Kremlin denies bid to sully French candidate

Mr Macron is the front runner in the French presidential elections in May.
Mr Macron is the front runner in the French presidential elections in May.

MOSCOW • The Kremlin has denied being behind media and Internet attacks on the campaign of French presidential candidate Emmanuel Macron, though the front runner's camp has renewed its charges against Russian media and a hackers' group in Ukraine.

Kremlin spokesman Dmitry Peskov, replying to a question on a daily conference call on Tuesday, said charges made the day before by Mr Macron's party chief Richard Ferrand were absurd.

"We didn't have and do not have any intention of interfering in the internal affairs of other countries, or in their electoral processes in particular," Mr Peskov said.

That there is a "hysterical" campaign against President Vladimir Putin "in certain countries abroad is an obvious fact", he said.

Mr Ferrand had said that the French centrist politician, who is now viewed by opinion polls as the favourite to win the elections in May, had become a "fake news" target of Russian media and that his campaign was facing thousands of Internet attacks.

Mr Ferrand also said Moscow looked favourably on the policies of French far-right leader Marine Le Pen and centre-right candidate Francois Fillon - election rivals of Mr Macron - and that both had been "mysteriously spared" criticism from the Russian media.

Mr Macron's strong pro-Europe stance was not to Russia's liking, however, he said.

Ms Le Pen, who heads the National Front and is Mr Macron's closest competitor in the race for the Elysee, wants to take France out of the European Union and supports Russian policy on Ukraine.

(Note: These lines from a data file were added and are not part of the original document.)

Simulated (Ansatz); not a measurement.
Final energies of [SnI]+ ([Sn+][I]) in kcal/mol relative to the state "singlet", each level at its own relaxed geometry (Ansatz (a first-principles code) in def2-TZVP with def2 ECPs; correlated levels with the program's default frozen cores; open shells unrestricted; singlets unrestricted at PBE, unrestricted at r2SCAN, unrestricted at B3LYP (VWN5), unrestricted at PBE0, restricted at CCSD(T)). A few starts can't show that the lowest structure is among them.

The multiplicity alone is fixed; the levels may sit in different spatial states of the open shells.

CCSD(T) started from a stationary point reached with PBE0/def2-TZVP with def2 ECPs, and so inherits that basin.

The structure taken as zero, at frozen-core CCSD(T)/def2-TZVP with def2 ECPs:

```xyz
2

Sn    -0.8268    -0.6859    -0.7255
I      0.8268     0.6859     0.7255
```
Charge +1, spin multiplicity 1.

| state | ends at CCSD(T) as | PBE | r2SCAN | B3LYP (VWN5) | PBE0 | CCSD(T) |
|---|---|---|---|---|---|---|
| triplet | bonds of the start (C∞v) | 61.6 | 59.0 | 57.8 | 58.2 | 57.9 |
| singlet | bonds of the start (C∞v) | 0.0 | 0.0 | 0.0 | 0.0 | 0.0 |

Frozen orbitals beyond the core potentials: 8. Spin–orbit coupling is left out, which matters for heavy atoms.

Mr Ferrand renewed those charges on Monday, saying the databases and e-mail boxes of Mr Macron's En Marche! (Onwards) party were under attack.

He said about half of these thousands of attacks came mainly from Ukraine and had been organised and coordinated by a "structured group" and not by lone hackers.

He again pointed the finger at Russian state-controlled media Russia Today and Sputnik, saying they were spreading "the most defamatory" rumours about Mr Macron, including those relating to his private life and the financing of his campaign.

Both Russia Today and Sputnik have denied spreading "fake news" about Mr Macron and say Mr Ferrand's allegations are unfounded.